The great English actor, Edmund Kean, was reported to have said on his deathbed, “Dying is easy; comedy is hard.”
Exhibit A: Baywatch.
Wants to be 21 Jump Street
No one in their right mind seriously expected that a feature reboot of the nineties kitsch classic TV show was going to be Tennessee Williams. 21 Jump Street, maybe. In 2012, Columbia Pictures and directors Phil Lord and Christopher Miller, turned that inherently campy TV show from the late eighties into a full-out shock comedy, and raked in some $42 million their opening weekend.
Of course, 21 Jump Street was funny, a claim Baywatch simply can’t make. Joke after joke lands with a leaden thud, dragging the movie down with it as surely as an anchor around the neck. And director Seth Gordon, an experienced TV comedy hand who also helmed Horrible Bosses, doesn’t seem to have a handle on the tone he’s going for. Role model 21 Jump Street went for the R-rated, shock comedy mold from the opening frame and applied it consistently all the way to bringing the house lights back up. This included vulgar language, nudity, drug use and graphic violence with nary a blink.
Porn sensibilities come to TV
In the seventies, Charlie’s Angels brought big-haired, pouty-lipped porn sensibilities to a benign, primetime network series. Baywatch seemingly did much the same. The guiding principle was an, innocent, transparent titillation. As a movie, it seems to want to be 21 Jump Street, but doesn’t quite have the cojones. The result is unsatisfying, if less irritating than the recent feature film reboot of CHiPS. It might also be noted that beautiful people in bathing suits running in slow motion was a bigger novelty in the nineties, before porn sensibilities made an undiluted jump to the internet.
Dwayne “The Rock” Johnson, who has been steadily turning into one of the must-haves for a successful summer movie, takes over the role of chief lifeguard Mitch Buchannon, a role originally played by David Hasselhof. Mitch is holding tryouts for three open positions on his team, but it’s clear he’s going to have disgraced Olympic swimmer Matt Brody (Zac Efron) forced on him for one of them. His disgrace is not, as you might expect, lifted from the headlines, but from another movie, namely Pitch Perfect. A badly hungover Matt vomited in the pool during his one team relay event, and has been nicknamed “The Vomit Comet” since.

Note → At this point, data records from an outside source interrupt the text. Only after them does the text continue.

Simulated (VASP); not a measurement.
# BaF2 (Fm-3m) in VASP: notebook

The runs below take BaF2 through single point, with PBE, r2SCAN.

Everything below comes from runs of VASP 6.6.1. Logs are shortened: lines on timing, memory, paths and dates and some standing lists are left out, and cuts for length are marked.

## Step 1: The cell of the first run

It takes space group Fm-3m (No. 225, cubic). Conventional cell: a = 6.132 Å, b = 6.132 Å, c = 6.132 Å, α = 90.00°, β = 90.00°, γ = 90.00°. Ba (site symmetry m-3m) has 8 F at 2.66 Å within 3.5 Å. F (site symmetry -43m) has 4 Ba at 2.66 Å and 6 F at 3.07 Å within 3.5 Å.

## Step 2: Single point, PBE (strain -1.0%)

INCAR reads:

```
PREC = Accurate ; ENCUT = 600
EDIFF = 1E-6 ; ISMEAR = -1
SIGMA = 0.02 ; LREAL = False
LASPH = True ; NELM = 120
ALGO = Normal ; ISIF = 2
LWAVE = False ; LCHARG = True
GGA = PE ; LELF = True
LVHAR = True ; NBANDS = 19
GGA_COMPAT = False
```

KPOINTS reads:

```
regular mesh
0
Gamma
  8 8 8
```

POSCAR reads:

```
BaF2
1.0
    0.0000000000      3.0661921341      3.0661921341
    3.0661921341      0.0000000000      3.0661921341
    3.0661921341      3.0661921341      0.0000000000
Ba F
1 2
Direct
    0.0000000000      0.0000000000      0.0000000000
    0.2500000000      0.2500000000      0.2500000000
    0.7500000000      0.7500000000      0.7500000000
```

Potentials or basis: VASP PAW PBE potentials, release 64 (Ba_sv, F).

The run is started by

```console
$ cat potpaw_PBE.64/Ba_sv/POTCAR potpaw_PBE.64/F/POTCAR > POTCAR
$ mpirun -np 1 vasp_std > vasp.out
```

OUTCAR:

The other two slots are filled by non-athletic, tech nerd Ronnie (Jon Bass) and Summer Quinn (Alexandra Daddario). Ronnie has tried out before, and is painfully infatuated with lifeguard CJ, played by Kelly Rohrbach, who was clearly cast at least partly for her resemblance to Pamela Anderson, who originated the part.
Where have I seen this before?
Mitch puts his candidates through their training paces as if they were in a Ridley Scott war movie. It’s all in the interests of making the team a “family,” of course, and at times if you squint you’d swear it was Vin Diesel talking to his crew in the Fast and the Furious movies. Eventually a plot device emerges: Mitch discovers that bad guys are dealing drugs on the beach, and is determined to bring them to justice himself.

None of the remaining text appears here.